From Real Life to the Page: What the Shift from Realistic Novels to Memoir says about Literary Culture and Us
Art Edwards
The Writer Magazine
July 2012
I'd been reading nothing but contemporary work for months, trying to find new writers who engaged me. Then a friend encouraged me to reread “The Battler,” a Nick Adams story by Ernest Hemingway. In it, Adams gets mixed up with some tramps by the railroad tracks, and while it isn’t Hemingway’s best work, I was amazed how easily I gave myself over to it. I believed something important was at stake for Adams, and I surrendered myself completely to the story and writer.The experience made me remember what got me interested in writing in the first place. It also made me realize how infrequently I give myself in the same way to stories by contemporary writers.

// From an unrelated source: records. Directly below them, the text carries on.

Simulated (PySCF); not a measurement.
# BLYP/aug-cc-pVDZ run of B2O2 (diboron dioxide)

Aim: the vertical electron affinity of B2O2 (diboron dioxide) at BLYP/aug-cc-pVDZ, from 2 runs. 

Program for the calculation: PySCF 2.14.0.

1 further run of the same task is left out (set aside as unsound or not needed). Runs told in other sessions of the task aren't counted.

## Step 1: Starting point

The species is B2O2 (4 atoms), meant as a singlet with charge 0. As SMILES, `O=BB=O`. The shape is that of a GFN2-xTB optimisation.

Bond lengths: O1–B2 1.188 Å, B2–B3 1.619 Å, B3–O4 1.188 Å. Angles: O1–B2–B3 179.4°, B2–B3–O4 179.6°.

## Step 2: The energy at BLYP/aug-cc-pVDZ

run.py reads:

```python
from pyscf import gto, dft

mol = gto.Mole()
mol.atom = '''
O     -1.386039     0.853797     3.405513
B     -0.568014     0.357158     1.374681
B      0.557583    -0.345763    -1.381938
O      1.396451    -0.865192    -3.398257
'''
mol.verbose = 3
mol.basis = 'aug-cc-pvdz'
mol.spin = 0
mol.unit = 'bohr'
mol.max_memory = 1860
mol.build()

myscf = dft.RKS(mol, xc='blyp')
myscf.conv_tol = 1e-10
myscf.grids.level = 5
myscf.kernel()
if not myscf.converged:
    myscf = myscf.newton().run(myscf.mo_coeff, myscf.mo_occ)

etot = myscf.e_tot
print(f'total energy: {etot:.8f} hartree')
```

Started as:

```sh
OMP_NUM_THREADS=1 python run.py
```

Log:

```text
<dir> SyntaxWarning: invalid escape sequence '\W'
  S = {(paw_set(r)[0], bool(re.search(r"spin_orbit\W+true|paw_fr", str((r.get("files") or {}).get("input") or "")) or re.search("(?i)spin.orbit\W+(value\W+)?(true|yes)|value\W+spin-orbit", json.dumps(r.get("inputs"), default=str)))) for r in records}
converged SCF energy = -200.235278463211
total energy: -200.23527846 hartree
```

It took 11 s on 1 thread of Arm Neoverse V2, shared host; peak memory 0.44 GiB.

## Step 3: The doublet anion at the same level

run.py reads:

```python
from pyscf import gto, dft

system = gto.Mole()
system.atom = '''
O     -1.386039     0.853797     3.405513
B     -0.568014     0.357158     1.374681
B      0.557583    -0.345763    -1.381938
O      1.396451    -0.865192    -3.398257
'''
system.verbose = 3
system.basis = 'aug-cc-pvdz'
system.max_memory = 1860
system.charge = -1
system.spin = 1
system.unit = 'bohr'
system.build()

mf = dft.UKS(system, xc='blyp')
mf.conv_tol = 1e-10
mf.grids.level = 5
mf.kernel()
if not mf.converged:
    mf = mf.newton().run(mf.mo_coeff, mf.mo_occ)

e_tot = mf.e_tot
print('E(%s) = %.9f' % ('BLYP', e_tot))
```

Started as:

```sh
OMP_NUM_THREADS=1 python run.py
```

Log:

I say this with regret—I’m a contemporary writer, and there’s nothing I’d like more than to touch a reader the way “The Battler” touches me. I often wonder what the difference might be between the writings of yore and writing published today.
Contemporary literature
Ostensibly, there’s nothing wrong with contemporary literature. There are plenty of brilliant ideas, interesting characters, fine craft. What contemporary work often seems to lack is vitality. There’s often nothing to suggest the writer needed to write this story at this time, as though he might just as well have written a story about something else. The work strikes me as “not of the heart but of the glands,” as William Faulkner said. With a loss of vitality comes a loss of spark, and I don’t like to think contemporary literature has lost its spark.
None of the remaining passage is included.